The Stop the SURGE Act would create new ports of entry in 13 communities across the U.S.

TEXAS, USA — Sen. Ted Cruz introduced legislation Tuesday to the U.S. Senate that would establish new ports of entry across the U.S. in response to the “man-made crisis on the South Texas border.”

The “Stop the SURGE Act” would also require migrants attempting to cross the border in Texas, who encounter Border Patrol Sectors, be transferred to the new ports for processing. The act would create ports in 13 communities. 

In a press release, Cruz’s office said the legislation is “to demand” President Joe Biden, his administration and Congressional Democrats address what he calls a border crisis. It would also “provide much needed relief” to Border Patrol agents and local law enforcement officers in Texas.

When introducing the bill to the Senate, Cruz said the new ports of entry would be established in “Democrat-led communities” including North Hero, Vermont, and Martha’s Vineyard, Massachusetts.

“If Washington Democrats had to endure even a fraction of the suffering South Texas families, farmers, ranchers and small businesses have had to face, our nation’s immigration laws would be enforced, the wall would be built and the Remain in Mexico policy would be re-implemented,” Cruz said when introducing the Stop the SURGE Act. “I urge my colleagues on both sides of the aisle to stop ignoring the plight of South Texas communities and act swiftly to end this horrific humanitarian crisis.”

The other new ports of entry would be located in communities in states including Rhode Island, Connecticut, New York, Delaware and California, according to the release.

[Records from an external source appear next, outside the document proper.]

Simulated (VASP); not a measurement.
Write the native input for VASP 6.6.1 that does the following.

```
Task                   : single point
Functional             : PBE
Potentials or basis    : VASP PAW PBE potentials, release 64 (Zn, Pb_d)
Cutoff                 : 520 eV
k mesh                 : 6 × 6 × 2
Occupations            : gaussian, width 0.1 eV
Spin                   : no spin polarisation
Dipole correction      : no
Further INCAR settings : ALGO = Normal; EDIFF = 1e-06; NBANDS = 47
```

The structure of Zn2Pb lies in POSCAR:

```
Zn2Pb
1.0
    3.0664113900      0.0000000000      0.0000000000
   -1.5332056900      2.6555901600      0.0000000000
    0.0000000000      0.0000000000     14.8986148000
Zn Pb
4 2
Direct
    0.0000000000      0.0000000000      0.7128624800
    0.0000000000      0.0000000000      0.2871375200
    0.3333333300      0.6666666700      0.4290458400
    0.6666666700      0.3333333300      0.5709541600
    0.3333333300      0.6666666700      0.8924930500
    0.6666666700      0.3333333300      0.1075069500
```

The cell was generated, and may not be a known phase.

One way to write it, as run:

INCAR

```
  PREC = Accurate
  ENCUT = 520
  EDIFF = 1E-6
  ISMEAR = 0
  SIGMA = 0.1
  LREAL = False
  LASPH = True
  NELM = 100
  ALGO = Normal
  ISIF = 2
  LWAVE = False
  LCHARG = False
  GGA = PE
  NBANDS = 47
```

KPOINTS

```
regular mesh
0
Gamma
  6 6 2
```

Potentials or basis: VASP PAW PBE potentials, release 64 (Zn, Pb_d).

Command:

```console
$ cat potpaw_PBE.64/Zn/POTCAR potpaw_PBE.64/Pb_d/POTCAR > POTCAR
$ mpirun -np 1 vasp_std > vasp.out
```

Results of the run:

Last month, an estimated 17,000 migrants from Haiti gathered at the Del Rio International Bridge. The migrants were trying to cross the border to seek asylum in the U.S.

Cruz traveled to Del Rio in September to receive a briefing from Interim Chief Patrol Agent in Charge Robert Garcia and other Border Patrol staff, according to the press release. He also visited the border in August.